Table of Contents
Problem Statement
The Maximum Length of a Concatenated String with Unique Characters LeetCode Solution – “Maximum Length of a Concatenated String with Unique Characters” says that you’re given an array of strings and you need to choose any subsequence of the given array and concatenate those strings to form the new string that must contain only unique characters. We need to maximize the length of the new string formed by choosing the suitable subsequence.
Note: 1<=arr.length<=16
Example:
Input: arr = ["un","iq","ue"]
Output: 4
Explanation:
- Given input array has size 3.
- Consider all subsequences of the given array.

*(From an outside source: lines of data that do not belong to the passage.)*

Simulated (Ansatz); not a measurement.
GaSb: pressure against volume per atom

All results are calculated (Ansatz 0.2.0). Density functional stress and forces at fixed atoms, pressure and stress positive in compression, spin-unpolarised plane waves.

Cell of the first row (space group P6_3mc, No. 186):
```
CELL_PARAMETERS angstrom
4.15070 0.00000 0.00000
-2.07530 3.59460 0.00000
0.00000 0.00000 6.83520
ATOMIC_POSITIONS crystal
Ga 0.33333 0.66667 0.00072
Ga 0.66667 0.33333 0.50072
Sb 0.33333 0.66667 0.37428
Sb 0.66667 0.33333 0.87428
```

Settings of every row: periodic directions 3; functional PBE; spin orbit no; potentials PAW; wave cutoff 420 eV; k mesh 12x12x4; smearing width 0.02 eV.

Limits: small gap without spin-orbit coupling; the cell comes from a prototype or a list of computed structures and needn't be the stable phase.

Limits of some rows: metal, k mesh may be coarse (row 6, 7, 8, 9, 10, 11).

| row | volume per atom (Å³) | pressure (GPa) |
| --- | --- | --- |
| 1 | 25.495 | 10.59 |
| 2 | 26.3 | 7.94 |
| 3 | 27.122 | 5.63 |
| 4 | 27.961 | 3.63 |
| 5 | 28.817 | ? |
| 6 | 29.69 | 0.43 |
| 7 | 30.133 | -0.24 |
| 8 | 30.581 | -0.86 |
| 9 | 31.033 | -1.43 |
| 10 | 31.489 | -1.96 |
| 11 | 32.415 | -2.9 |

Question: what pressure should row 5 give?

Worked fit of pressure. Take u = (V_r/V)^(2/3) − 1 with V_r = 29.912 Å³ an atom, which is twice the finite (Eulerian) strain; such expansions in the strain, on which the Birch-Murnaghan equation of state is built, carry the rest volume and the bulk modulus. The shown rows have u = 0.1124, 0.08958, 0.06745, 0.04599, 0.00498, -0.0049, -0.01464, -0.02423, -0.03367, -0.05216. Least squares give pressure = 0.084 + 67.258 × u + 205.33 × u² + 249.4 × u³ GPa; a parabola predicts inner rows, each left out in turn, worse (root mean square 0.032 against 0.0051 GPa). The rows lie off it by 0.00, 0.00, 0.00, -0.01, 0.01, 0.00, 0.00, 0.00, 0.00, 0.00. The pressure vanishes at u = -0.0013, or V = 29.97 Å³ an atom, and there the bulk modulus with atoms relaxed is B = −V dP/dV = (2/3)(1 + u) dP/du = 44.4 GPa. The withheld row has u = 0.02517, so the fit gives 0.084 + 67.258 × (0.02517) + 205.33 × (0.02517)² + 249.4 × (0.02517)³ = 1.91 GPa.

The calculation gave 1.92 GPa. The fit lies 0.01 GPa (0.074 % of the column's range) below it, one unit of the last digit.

- [“”,”ue”,”iq”,”ique”,”un”,”unue”,”uniq”,”unique”] are the subsequences of the given input array.
- We can easily observe that strings at 1,2,3,4,5,7 are valid strings (strings containing only unique characters).
- Hence maximum length among all valid strings is 4.
Input: arr = ["cha","r","act","ers"]
Output: 6
Explanation:
- The maximum length of valid string that we can have is 6.
- One of the possible subsequence that gives 6 as the valid length is : “cha” + “ers” = “charers”
Approach
Idea:
- The main idea to solve this problem is to consider all possible subsets of the input array using Bitmasking (since n<=16).
- Let mask represent the appearance of arr[i], an ith bit of mask = 1 means there exists arr[i] in the subsequence.
- There is a total of 2^n bitmasking states starting from 0 to (2^n – 1) representing each possible subset that we can have.
- For each subset of the input array, we check if it can form a valid string?. If it can form, we’ll update the maximum length so far.
- Note that we’ll check if the subsets chosen to form a valid string by checking the resultant string must contain only distinct characters.
Code
C++ Solution:
class Solution {
public:
bool NoDuplicate(int& found,string s){
for(auto& c:s){
int pos = c-'a';
if((1<<pos)&found){
return false;
}
found |= (1<<pos);
}
return true;
}
int maxLength(vector<string>& arr) {
int ans = 0,n = arr.size();
for(int mask=0;mask<(1<<n);mask++){
int len = 0,ok = 1,found = 0;
for(int i=0;i<n and ok;i++){
if((1<<i)&mask){
if(!NoDuplicate(found,arr[i])){
ok = 0;
}
else{
len += arr[i].length();
}
}
}
if(ok){
ans = max(ans,len);
}
}
return ans;
}
};Java Solution:
class Solution {
int found;
private int NoDuplicate(String s){
for(int i=0;i<s.length();i++){
int pos = s.charAt(i)-'a';
if(((1<<pos)&found)>0){
return 0;
}
found += (1<<pos);
}
return 1;
}
public int maxLength(List<String> arr) {
int ans = 0,n = arr.size();
for(int mask=0;mask<(1<<n);mask++){
found = 0;
int len = 0,ok = 1;
for(int i=0;i<n&&(ok>0);i++){
if(((1<<i)&mask)>0){
if(NoDuplicate(arr.get(i))==0){
ok = 0;
break;
}
else{
len += arr.get(i).length();
}
}
}
if(ok==1){
ans = Math.max(ans,len);
}
}
return ans;
}
}Complexity Analysis for Maximum Length of Concatenated String with Unique Characters Leetcode Solution
Time Complexity
The time complexity of the above code is O(N * 2^N). We’re generating all possible subsets using bit masking hence 2^N factor comes. Also, for each subset, we’re iterating in the entire input array, hence overall complexity if O(N * 2^N).
Space Complexity
The space complexity of the above code is O(1) since we’re using only constant space.